3 Feb 12 - The funeral of Auschwitz survivor Roman Halter, who died earlier this week aged 85, was held yesterday in North London.
Dr James Smith, Chief Executive of the Aegis Trust and Chairman of The Holocaust Centre, was among those who attended.
“Roman Halter was not only a remarkable intellect and a great supporter of The Holocaust Centre and the Aegis Trust; he was also a very dear personal and family friend,” he said. “A true gentleman, his calm demeanor belied the unimaginable atrocities that he experienced and witnessed. We will all miss his inspirational presence and his quiet authority.”
Born in Chodecz, Poland, Roman was the only member of his family to survive the Holocaust and one of only four members of the Jewish community from Chodecz to live to the end of the war. Sent to the Lodz ghetto, he was later deported to Auschwitz and then Stutthof, before becoming a slave labourer in Dresden. An architect and a gifted artist, some of his works are displayed at both the Imperial War Museum and at The Holocaust Centre, for which he designed several of the stained-glass windows in the Centre’s Memorial Hall.
Roman is survived by wife Susie and three children, including son Ardyn who inherited his father’s exceptional artistic talent. Perhaps one of the most remarkable projects on which they collaborated involved creating the two great stained-glass windows which today adorn the Kigali Genocide Memorial in Rwanda’s capital, a site where some 250,000 victims of Rwanda’s 1994 genocide lie buried. The symbolism of designing and gifting these windows was not lost on Roman, and captured his desire to use his authority as a survivor of the Holocaust to speak out on the problem of genocide as a continuing scourge of the modern world.
When Stephen Smith – who co-founded The Holocaust Centre and the Aegis Trust with his brother James – moved to Los Angeles to take up the post of Executive Director of the Shoah Foundation in 2009, Roman was among those who gave interviews commenting both on Stephen’s move, and on the impact of the work in which he had been involved to date. An edited summary of the text of that interview follows (in which Roman sometimes refers to The Holocaust Centre as ‘Beth Shalom’, the name by which it is affectionately known in much of the survivor community).
“[Before The Holocaust Centre was established,] someone donated a building in London for a Holocaust centre. I made a huge model and also discussed with [Sir] Martin Gilbert what was going to be inside. And that was debated for month after month. And before this debate was finished, Beth Shalom started. Without any discussion, without any debate, it was started not by Jewish people but by somebody who really was moved by the tragedy of the Holocaust, and put in money in order to begin it. I found it fantastic. Really, that warmed my heart, that people can be so moved, and so broad-minded, that without committees they as a family could do this. I'm full of praise even now.

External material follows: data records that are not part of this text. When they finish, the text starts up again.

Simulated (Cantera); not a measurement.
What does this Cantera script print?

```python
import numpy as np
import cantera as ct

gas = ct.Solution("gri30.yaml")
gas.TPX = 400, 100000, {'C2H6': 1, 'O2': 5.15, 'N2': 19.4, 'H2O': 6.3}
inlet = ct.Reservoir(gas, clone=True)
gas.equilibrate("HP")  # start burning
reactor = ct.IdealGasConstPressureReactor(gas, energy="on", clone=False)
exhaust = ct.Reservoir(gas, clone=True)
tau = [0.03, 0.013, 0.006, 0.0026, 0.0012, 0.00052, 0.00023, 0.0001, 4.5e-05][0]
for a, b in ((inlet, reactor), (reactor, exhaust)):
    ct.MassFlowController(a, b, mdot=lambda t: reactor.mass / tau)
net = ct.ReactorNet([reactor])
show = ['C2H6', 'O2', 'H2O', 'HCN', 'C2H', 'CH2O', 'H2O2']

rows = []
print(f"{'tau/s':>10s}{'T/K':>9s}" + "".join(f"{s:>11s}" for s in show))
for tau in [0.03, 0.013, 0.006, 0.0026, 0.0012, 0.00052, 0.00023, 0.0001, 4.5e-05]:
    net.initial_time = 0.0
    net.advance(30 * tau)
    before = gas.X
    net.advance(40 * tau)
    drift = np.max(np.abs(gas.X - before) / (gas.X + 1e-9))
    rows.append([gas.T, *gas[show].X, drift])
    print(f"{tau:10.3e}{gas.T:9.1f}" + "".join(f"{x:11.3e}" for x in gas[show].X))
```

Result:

“Most of the people who were murdered have no place where they could be remembered. It's part of the Jewish tradition that you bury people and you visit the graves. There are no places really where you can do this, and in fact The Holocaust Centre is both a museum and a memorial place to us survivors. It keeps their names alive. And so to a survivor it means a lot.
“It was James and Stephen then, two young men, and we were quite impressed that this place had displays to which you could bring not only grown-ups but also teenagers without traumatising them. And that was important. James and Stephen were impressive, and we thought this place was in very good hands.
“I love the whole family, Marina, Eddie, James and Stephen. But I found that Stephen grew in stature, wisdom and knowledge to such an extent that when he was selected for [the role of Executive Director at the Shoah Foundation in] Los Angeles, I wasn't surprised. I thought people there had the right idea to choose the best person for the job.
“I find Stephen an extraordinary person who comes very close as a human being to anyone who talks to him. I think really that eventually he's going to be acknowledged as one of the great people of this century, and I wish him well. What I request is that he should keep in contact with us, because we feel he is part of the family of survivors, and we survivors have tremendous admiration for him – and great affection.”